(Adds comments from provincial finance minister, real estate agent, economist)
By Nicole Mordant
VANCOUVER, Nov 29 (Reuters) - Foreign purchases of Vancouver-area properties nudged off lows in October as international investors, initially unnerved by a tax on foreign home ownership aimed at cooling red-hot prices, returned to Canada’s most expensive property market.
Foreign buying may have been artificially low in the months since August when a 15 percent foreign property transfer tax was introduced, as a large number of transactions were advanced to July to avoid the tax, economists and real estate agents said.
“Foreign purchases are re-emerging to a limited degree,” British Columbia’s finance minister, Michael de Jong, told reporters after releasing the province’s fiscal forecast.
Overseas investors made up 3 percent of home sales in October in metro Vancouver, according to data from the Finance Ministry. That compared with 1.8 percent in September and 1.4 percent in August, but still well down from the 13.2 percent between June 10 and Aug. 1, the period before the tax took effect.
The provincial government introduced the tax after many residents and housing advocates complained that foreign buyers, especially from China, were driving up prices and making homes unaffordable for local people. Critics of the tax have said it is unfair to existing property owners and will hurt the economy.

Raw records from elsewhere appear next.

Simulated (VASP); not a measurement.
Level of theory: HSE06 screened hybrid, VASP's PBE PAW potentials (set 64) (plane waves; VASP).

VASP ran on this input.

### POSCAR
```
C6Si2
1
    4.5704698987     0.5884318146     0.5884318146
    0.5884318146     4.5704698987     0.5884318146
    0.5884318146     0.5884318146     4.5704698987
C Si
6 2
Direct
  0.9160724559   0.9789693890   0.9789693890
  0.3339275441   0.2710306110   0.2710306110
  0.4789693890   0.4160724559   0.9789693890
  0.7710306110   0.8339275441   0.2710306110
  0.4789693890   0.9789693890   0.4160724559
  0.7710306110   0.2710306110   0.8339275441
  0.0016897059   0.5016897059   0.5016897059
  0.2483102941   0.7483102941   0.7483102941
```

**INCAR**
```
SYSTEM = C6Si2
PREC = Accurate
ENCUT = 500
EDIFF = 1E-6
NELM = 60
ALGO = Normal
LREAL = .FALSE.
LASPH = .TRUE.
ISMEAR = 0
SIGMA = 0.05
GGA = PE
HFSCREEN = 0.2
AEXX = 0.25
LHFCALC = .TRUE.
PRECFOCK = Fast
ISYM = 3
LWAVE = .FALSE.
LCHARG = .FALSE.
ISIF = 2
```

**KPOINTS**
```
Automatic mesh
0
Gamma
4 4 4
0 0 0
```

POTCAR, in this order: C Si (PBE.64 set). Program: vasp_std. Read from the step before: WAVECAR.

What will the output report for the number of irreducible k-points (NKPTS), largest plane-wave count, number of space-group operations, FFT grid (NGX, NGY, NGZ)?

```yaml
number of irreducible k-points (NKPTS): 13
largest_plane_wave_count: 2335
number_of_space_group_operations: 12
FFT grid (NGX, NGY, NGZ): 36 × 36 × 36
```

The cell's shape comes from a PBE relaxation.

The provincial government expects that foreign property purchases would settle at around 4 percent to 5 percent of total sales over time, Finance Ministry spokesman Jamie Edwardson said.
Cameron Muir, chief economist at the B.C. Real Estate Association, said it was too early to say whether the increase in October signals a return of demand, but he said some of the recovery is just a bounce back from artificially low levels in September after buyers moved early to avoid the tax.
In Richmond, a Vancouver suburb which according to provincial data has the highest concentration of foreign buyers, international property purchases rose to 7.2 percent of the total transaction value in October compared with 3.1 percent in September.
The province said it was closely monitoring foreign house purchasing data from an area on the southern tip of Vancouver Island, which includes Victoria, the province’s capital, where foreign purchases accounted for 10.3 percent of the value of transactions. The property tax does not apply in this area.
Data out earlier this month showed overall Vancouver-area home sales fell nearly 40 percent year-to-year in October in the wake of the tax.